Filling, boil the water with Gula Melaka and pandan leaves. Lower the heat and simmer until all the sugar has melted. And coconut and stir until all the coconut has been coated with the sugar and is relatively dry and not much moisture left (about 5-6 minutes) let it cool and place in the fridge until needed.
Crepes, blend the Pandan leaves with water and strain the Pandan juice, use the back of a spoon to press out the juice.
In a large bowl combine the flour, tapioca flour, Pandan powder and salt. Gradually add the Pandan juice and coconut milk. Stir well until no lumps. Then add the oil and whisk until the batter is smooth.

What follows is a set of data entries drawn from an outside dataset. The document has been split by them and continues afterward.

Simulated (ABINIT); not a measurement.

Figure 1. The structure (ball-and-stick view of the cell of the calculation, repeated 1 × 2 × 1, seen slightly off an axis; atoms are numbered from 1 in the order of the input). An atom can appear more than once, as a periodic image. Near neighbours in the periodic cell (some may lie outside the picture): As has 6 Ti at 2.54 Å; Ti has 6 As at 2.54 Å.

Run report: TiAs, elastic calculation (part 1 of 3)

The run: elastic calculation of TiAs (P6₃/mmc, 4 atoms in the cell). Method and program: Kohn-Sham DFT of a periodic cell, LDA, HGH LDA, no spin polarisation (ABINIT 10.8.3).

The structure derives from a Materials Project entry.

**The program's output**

Heat a pan over medium-low heat. Grease the pan really well. Remove pan from heat. Pour 1/3 cup of batter in the pan and swirl the pan around to evenly coat the bottom with the batter. Cover with a lid and cook for 1 minute. Remove the lid and let the crepe to cook for a further minute. Then loosen with a spatula and flip. Cook for 20 seconds on the other side. Let cool completely.
Assemble, place a Pandan crepe on clean work surface. Take about 1-2 tsp of filling and place it in the center of the crepe. Roll up the crepe and fold in the sides to enclose the filling. Place seam side down. Repeat with the remaining crepes.